Radhakrishna, Professor and Head, Department of Civil Engineering, RV College of Engineering, Affiliated to Visvesvaraya Technological University, Bengaluru

Characteristics of Alternative building materials
Cement concrete is the most consumed materials on the earth next only to water. The ingredients used in preparing concrete are not sustainable. The ingredients are responsible for causing global warming. The most commonly used binder -conventional Portland cement releases considerable amount of carbon dioxide during its manufacture. The mining of popular fine aggregate, sand is causing many environmental imbalances. The coarse aggregates is obtained from quarrying which results in depletion of hard rocks. In view of this, there is a need of developing alternative materials. This paper addresses the technology of alternative building materials to cement, aggregate and masonry units. The use of waste materials like fly ash, slag, recycled aggregate are illustrated. Mortar and concrete were prepared only by using alternative materials including the water. It was found that these materials have high potential in replacing the conventional materials without compromising the strength and durability.

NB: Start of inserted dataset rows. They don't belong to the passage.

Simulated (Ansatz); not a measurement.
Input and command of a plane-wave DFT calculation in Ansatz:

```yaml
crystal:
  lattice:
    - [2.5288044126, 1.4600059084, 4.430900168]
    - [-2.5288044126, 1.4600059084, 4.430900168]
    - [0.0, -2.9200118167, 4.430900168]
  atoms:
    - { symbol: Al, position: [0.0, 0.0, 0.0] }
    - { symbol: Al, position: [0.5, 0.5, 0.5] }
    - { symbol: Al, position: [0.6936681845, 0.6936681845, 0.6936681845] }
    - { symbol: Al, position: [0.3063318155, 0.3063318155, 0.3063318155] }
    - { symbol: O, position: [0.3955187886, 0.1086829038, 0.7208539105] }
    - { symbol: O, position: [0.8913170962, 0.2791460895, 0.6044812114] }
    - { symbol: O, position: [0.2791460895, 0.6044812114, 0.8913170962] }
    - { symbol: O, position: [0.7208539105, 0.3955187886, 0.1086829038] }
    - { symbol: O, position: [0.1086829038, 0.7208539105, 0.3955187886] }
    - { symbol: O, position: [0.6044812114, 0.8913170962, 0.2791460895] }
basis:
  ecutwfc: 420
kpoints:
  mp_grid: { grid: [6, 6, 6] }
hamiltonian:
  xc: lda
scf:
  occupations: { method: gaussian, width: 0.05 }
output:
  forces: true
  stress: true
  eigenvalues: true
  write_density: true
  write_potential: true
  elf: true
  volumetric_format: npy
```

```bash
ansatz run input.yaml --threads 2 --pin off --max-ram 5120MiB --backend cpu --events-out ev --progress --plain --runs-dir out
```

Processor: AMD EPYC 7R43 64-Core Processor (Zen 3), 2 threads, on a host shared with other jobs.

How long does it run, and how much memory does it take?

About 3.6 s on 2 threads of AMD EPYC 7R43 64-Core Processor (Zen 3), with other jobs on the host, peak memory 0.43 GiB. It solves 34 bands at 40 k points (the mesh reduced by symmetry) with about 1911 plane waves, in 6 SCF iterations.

Concrete is widely used construction material around the world. It is due to its wide ranging performance properties, suitability and the ease with which it can be produced regionally. Concrete usage worldwide is second only after water. According to Plunge [01], one tonne of concrete is produced every year per person on this planet. According to another estimate, approximately 17,000 million tonnes of concrete is produced annually world-wide [Mehta [02]]. Concrete is associated with Portland cement, the main ingredient of conventional concrete. Portland cement is undisputedly the most widely used binder in making concrete. With the infrastructure development growing and housing sector booming, the demand for concrete is bound to shoot-up. Annual incremental increase of Portland cement is about 3% as estimated by McCaffrey [03]. The world cement production was about 1 billion tonnes in 1990 [Mehta [02]], 1.5 billion tonnes in 1995 and was about to cross 2.2 billion tonnes in 2010 as reported by Malhotra [04]. It was reported that by the year 2020, conventional cement requirement is estimated as 3.5 billion tones [[Mehta [02]].

A real sustainability meets the requirements of the present without compromising the future generations to meet their own needs [Gajanan M. Sabnis et. al. [5]]. Sustainable development related to the socio-economic along with environmental aspects. The construction industry is uniquely positioned to meet the challenges of sustainable development [Gajanan M. Sabnis et. al. [5]] by reducing the quantity of cement in concrete and by using alternate building materials. It is an established fact that fly ash, Ground granulated Blast Furnace Slag (GGBS) can replace cement partially or completely. Similarly conventional aggregates can replace the recycled aggregates with some modifications.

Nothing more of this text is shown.